Thus, the 1925 amendments serve to obfuscate the key question troubling everybody: the role of international experts.

Last week, Iegor Soboliev, an MP and dismissed head of the anti-corruption committee in the Parliament, stated that the current leadership of Ukraine has finally come to terms with the necessity to adopt this law and that the final voting on the bill is to take place on 7 June.

He also confirmed that an agreement had been reached on all issues except for the right of the international experts’ council to dismiss any unacceptable candidate for the position of an anti-corruption judge.

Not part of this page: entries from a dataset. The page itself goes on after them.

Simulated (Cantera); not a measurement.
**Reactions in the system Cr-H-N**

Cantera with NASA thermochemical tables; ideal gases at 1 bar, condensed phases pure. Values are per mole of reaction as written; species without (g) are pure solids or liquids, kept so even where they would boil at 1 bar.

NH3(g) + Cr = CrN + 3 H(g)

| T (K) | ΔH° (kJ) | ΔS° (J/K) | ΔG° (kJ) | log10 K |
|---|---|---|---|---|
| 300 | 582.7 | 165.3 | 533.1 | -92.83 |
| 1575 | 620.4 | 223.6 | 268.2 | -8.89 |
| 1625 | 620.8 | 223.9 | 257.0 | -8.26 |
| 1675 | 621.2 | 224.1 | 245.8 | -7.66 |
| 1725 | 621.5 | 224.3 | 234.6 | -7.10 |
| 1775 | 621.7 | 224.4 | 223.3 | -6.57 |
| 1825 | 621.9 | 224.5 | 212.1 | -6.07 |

Krasnosilska explains that there can be two scenarios:

The conditions are clear. We critically need the IMF tranche for which we have to adopt a proper law on the anti-corruption court. In the beginning of 2019, we need to pay the majority of our external debts. We are not able to do it without the IMF tranche. It is also problematic to take money elsewhere, even our Euro bonds can hardly attract someone. So we can turn into a country not supported even by the IMF. Ukraine will lose the trust of investors. Failing the vote for the bill according to IMF policy requirements and thus not receive its tranche is not an option for the government. Will the MPs try to manipulate? Probably there will be attempts. They can adopt the edition of the law which will not fit the requirements of the IMF and the president will have two options. First, he will come to the IMF and say that he can’t influence the parliament. The parliament will be the bad guys. Despite the fact that half of the presidential Petro Poroshenko’s Bloc would not vote, he will say that he is not guilty. Will the IMF buy it? Probably not. The second option is that he will deceive MPs. He can receive from them a bill in a bad edition and then veto it and to turn it back with suggestions of a better edition. And again he will presented in a good light and the new stage of negotiations will take place.”

Andreas Umland, German political scientist and a historian is confident that the creation of the Anti-Corruption Court in Ukraine has two meanings.

The practical one is about the creation of a court which will consider cases of corruption of top officials. And a symbolical one: it is important for western politicians who stand for continuing to support Ukraine, as they have to explain the financial support to Ukraine to their voters, parties and the Parliament.

Meanwhile, according to the poll of Ilko Kucheriv Democratic Initiatives Foundation, only 5% respondents are ready to trust representatives of the president to create the anti-corruption court.  Meanwhile, representatives of anti-corruption NGOs (47%) and the experts of western countries (38%) would be trusted the most. 13% would trust the Parliament and 9% – the bodies of judicial self-governance in his question.